The Nobel prize and the gender gap

I’m a bit late to the party but for those still not aware, Harvard’s Claudia Goldin won this year’s Nobel Prize in Economics for her work on women’s labour market outcomes. The Nobel Committee provided a very good press release; a 7-page ‘popular economics’ brief; as well as a much longer advanced report that delves into her scientific contributions more deeply. Do check them out.

One of Goldin’s key contributions is on the gender pay gap. There’s a lot of misinformation in this space – for example, the Albanese government has a commitment to “close the gender pay gap” – a task that, using Goldin’s insights, is unachievable without recognising why the gap exists in the first place. Comparing averages, such as the Minister for Women Katy Gallagher recently did, is at best naive, at worst extremely deceptive:

“[T]here is still plenty of work to do for women whose weekly full-time income is still, on average, $252.30 lower per week than men.”

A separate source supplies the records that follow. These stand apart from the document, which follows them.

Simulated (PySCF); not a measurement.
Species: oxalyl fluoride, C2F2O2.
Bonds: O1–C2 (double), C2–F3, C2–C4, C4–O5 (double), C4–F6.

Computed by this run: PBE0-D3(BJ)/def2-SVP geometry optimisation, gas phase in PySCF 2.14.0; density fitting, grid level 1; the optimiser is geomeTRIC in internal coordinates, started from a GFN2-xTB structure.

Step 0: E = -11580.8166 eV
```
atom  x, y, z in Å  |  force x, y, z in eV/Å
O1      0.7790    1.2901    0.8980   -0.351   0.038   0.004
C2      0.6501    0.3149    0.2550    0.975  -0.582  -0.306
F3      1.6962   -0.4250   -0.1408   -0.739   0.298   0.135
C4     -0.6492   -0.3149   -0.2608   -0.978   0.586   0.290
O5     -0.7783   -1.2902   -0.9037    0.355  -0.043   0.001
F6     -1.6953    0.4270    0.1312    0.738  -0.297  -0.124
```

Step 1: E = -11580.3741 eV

Goldin showed that there are two kinds of gender gaps, employment and earnings. In Australia, the former has narrowed as participation rates of men and women changed over time: men dropped from a 84.2% participation rate in 1966 to 71.7% today, while women have dramatically increased theirs from 36.6% to 62.5%.

The participation rate gap has narrowed over time.

By digging through historical archives, Goldin revealed – contrary to what was popular belief for a long time – that back in the early part of last century women actually had similar rates of workforce participation as they do today. But as the world industrialised and machines replaced the need for farm workers, their participation rates dropped off, presumably because someone had to stay home with the kids. Goldin attributes the modern revival in women’s participation to contraception and various other changes that empowered women, leading to a rise in formal education and employment.

According to Goldin, a large part of the gender earnings gap is explained by two factors. First, women tend to self-select into occupations that are more flexible – while women are more highly educated than men on average, their representation in STEM fields is still very low. It’s also likely to stay low given the distribution of current students, with far more women studying ‘society & culture’ and ‘health’, and more men in ’engineering & related technologies’ and ‘information technology’. The average pay gap that Minister Gallagher wants to close will stay wide open so long as women remain underrepresented in higher-paying STEM occupations.

There’s still a large gender gap in field of study.

The second factor that explains the earnings gap is that women have 100% of the children and often raise them too. Goldin’s work shows that around 85% of the gender pay gap can be explained by the ‘parenthood effect’. According to the Nobel Committee:

“They present a framework of compensating differentials, in which women receive a wage penalty for demanding a job flexible enough to be the on-call parent. Men, on the other hand, receive a premium for being flexible enough to be the on-call employee, i.e., constantly available to meet the needs of an employer and/or client. In jobs where such ‘face time’ is valued, one employee cannot easily substitute for another and part-time work is hard to implement. Nonlinearities in wages emerge as a result: workers willing to work many hours are rewarded with a higher wage.”

The Albanese Government’s Workplace Gender Equality Amendment (Closing the Gender Pay Gap) Bill 2023, which focuses heavily on collecting and publishing wage gap data with a next step being the creation of ‘gender equality targets’, looks like it will miss these nuances. While Goldin’s work is understandably light on policy recommendations (there is no easy answer), legislation alone is unlikely to do much to change the gender gap in earnings or occupations. And setting targets could be downright destructive: if the pool of women is smaller than men within certain professions due to choices made much earlier in life, then to achieve equality in outcomes necessitates promoting less experienced women above their more qualified male colleagues. I’m not sure how that might affect organisational performance or morale, and I’m not sure the Albanese Government does either.

While governments are notoriously short-term in their thinking (always the next election), what might be more effective at closing the gap is addressing the prevailing culture of ‘woman stays home with child while man works’. Or variants of it, such as women disproportionately choosing more ‘flexible’ career paths due to being the ‘on-call’ parent. Assuming, of course, that’s what people actually want: who am I to say?